Kosher wine is getting better and better every year. Our job of selecting kosher wines is made a little easier because like last year, Cindy Altberger arranged it so we could tasted a bunch of new wines with a group of parishioners from The United Synagogue of Hoboken. Thanks Cindy and all of you who helped us to make a great selection of kosher wine at Cork
Wine is an important part of a Seder meal during the celebration of Passover signifying the liberation of the Israelites from Egyptian slavery. Four cups of wine are poured and drunk in accordance with four promises made by god found in Exodus, "I will take you out Egypt,” "I will save you from Egyptian slavery”, “I will redeem you with my power”, "I will take you as my people”.
This wine will go with just about anything and it was a popular choice during the tasting
PSAGOT Rose’ 2016
This is a wine that comes from vineyards are planted on ancient limestone terraces at an altitude of 900 meters above sea level in the northern hills of Jerusalem. Made from a blend of 49% Merlot, 36% Petite Sirah, and 15% Shiraz. This wine has a beautiful blood orange, tinted pink color with inviting aromas of melon, wild strawberry, and soft notes of limestone.

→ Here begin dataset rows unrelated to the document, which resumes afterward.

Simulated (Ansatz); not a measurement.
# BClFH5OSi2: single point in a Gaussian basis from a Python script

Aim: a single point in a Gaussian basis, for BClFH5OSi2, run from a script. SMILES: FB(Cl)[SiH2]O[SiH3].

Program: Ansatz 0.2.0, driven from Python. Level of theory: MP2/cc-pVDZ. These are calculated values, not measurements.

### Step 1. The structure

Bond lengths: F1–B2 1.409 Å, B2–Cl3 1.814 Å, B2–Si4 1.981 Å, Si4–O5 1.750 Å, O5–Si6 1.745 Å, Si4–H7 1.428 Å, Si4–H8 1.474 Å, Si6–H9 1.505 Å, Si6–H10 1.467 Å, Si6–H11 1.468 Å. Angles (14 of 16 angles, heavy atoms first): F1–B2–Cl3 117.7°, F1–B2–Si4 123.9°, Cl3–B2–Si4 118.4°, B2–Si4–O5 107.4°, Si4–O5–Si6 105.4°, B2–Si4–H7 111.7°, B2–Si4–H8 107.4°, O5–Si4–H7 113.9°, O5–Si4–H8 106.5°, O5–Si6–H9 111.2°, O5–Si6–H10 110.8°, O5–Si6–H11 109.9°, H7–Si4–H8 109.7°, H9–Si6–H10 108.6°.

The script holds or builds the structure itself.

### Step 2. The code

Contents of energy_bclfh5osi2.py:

Medium /light in body this wine has a clean bright attack with layered flavors of tart golden apple, and undertones of strawberry and rhubarb with subtle minerality that leads you to a lingering crisp finish. We are going to sell this wine for as long as it lasts and you will be able to find it in or kosher selection or the international the rose section all summer.
Beet and Horseradish Cured Salmon
What you will need:
6 ounces horseradish, grated fresh, or prepared, well drained
1 salmon fillet, about 3 pounds, skin on
1 pound red beets, raw, peeled and grated, juice included
1 large bunch fresh dill, roughly chopped
½ cup plus 2 tablespoons granulated sugar
1 cup plus 2 tablespoons kosher salt (See note.)
¼ cup cracked black pepper.
How to prepare it:
If using fresh horseradish, peel, cut into chunks and process in a food processor, using the steel blade. Do not grate it by hand; the fumes will be overpowering. Drape the food processor with a damp towel and carefully crack the lid, under the towel, to absorb the fumes.
Remove pin bones from salmon and set aside. In a large stainless steel or glass bowl, combine horseradish and remaining ingredients, wearing gloves to avoid turning your hands purple. Choose a nonreactive pan that is just large enough to hold the salmon fillet or line a pan with plastic wrap. Drizzle a little of the beet mixture on pan and place the salmon, skin-side down, on top. Cover the flesh with remaining beet mixture, making it thinner on tail and belly section and thicker everywhere else. Cover with plastic wrap, place another pan on top, and weight with cans. Cure in refrigerator for 3 days. Gently scrape off beet mixture and discard. Cut salmon in thin slices and serve. Whole fillet, well wrapped in plastic, will last 1 week refrigerated.
(Note) Kosher salts are made through different processes, and as a result differ in weight. The kosher salt tested was Diamond Crystal; Morton weighs almost twice as much, so use less, about 2/3 cup.